Former US Senate majority leader Harry Reid may be retired from Congress, but he still has ideas on how lawmakers should study unidentified flying objects, or UFOs.
A report detailing US military encounters with UFOs requested by the Senate intelligence committee is due to be released in June, (although it may be delayed). However, the findings should not be seen as the end of the current investigations into UFOs or unidentified aerial phenomena (UAP), he said.
“Congress should make this an ongoing program. I don’t think the report is going to tell us too much. I think they need to study it more and not just have one shot at it,” Reid told the Guardian.
The former Democratic senator from Nevada has long been fascinated by UFOs and has been increasingly more vocal on the subject since his retirement in 2017.

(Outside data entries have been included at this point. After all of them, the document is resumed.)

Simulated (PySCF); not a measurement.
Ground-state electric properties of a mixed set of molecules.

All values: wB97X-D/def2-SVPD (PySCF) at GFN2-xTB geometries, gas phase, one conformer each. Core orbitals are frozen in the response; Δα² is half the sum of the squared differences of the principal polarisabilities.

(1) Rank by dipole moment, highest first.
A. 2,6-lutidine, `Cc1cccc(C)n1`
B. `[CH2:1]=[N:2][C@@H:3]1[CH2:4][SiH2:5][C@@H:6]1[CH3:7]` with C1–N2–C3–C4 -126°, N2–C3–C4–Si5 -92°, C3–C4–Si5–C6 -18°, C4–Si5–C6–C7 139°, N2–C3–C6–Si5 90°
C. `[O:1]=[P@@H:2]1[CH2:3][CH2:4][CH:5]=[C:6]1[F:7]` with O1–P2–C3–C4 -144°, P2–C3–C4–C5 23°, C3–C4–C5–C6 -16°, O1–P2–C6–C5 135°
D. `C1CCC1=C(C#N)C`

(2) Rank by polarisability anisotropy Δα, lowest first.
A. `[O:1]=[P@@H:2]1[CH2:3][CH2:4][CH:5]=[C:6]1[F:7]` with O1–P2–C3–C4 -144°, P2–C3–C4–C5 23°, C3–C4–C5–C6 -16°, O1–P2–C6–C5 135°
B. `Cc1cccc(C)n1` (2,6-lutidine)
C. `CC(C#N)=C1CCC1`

In 2007, Reid joined his colleagues Senators Ted Stevens, a Republican from Alaska, and Daniel Inouye, a Democrat from Hawaii, to invest $22m in a clandestine Pentagon operation that would be called the Advanced Aerospace Threat Identification Program (AATIP). The program investigated military reports of UFOs and other inexplicable aerial objects. It was shut down in 2012.
“They had many sightings, hundreds and hundreds of these sightings. I didn’t know if it would be 20 or 40 – I was stunned – it was hundreds of them,” Reid said.
AATIP was the predecessor to the current Unidentified Aerial Phenomenon Task Force, which is expected to release its findings shortly.
The US is enjoying an exponential surge in interest – and rapid shedding of taboos – regarding taking UFOs seriously. With scientists and high-profile politicians weighing in on the conversation – including former President Barack Obama, Reid’s efforts are now more fully appreciated. He compares the current era with that of the Wright Brothers and the beginnings of modern air travel.
“I believe it’s just as if we were starting airplanes. Airplanes were not understood very quickly. There’s so much to learn. Technologically, everything today is happening quickly. UFOs fascinate people who are pilots, physicists, because they can’t understand how these UFOS have no vapor trail, no lights on them, yet they can go so fast, so quickly. If it was under the technology we have today it would kill the pilots. We’re at the infancy of it,” he said.
When asked about the role of private sector companies and space travel, he expressed admiration for entrepreneurs like Elon Musk, who the former senator said he has met “several times”.
“We’ve not talked about UFOs because the last time I met with him we weren’t even talking about UFOs and now we are,” Reid said, leaving the door open for that conversation with the tech mogul.
“The work that Musk has done is really breathtaking and how it has influenced the public forum today … people are fascinated by what he’s doing. We have these spaceships going up and coming back, he fixes them up … sends them back up,” he said referring to SpaceX’s successful launches of reusable rockets.
Reid also expressed optimism that there are people alive now who may live to see much more commonly available space travel in their lifetimes.
“There’s every indication that there’s going to be a lot more space travel, they’ll have colonies on the moon and we’ll have room beyond that,” he said.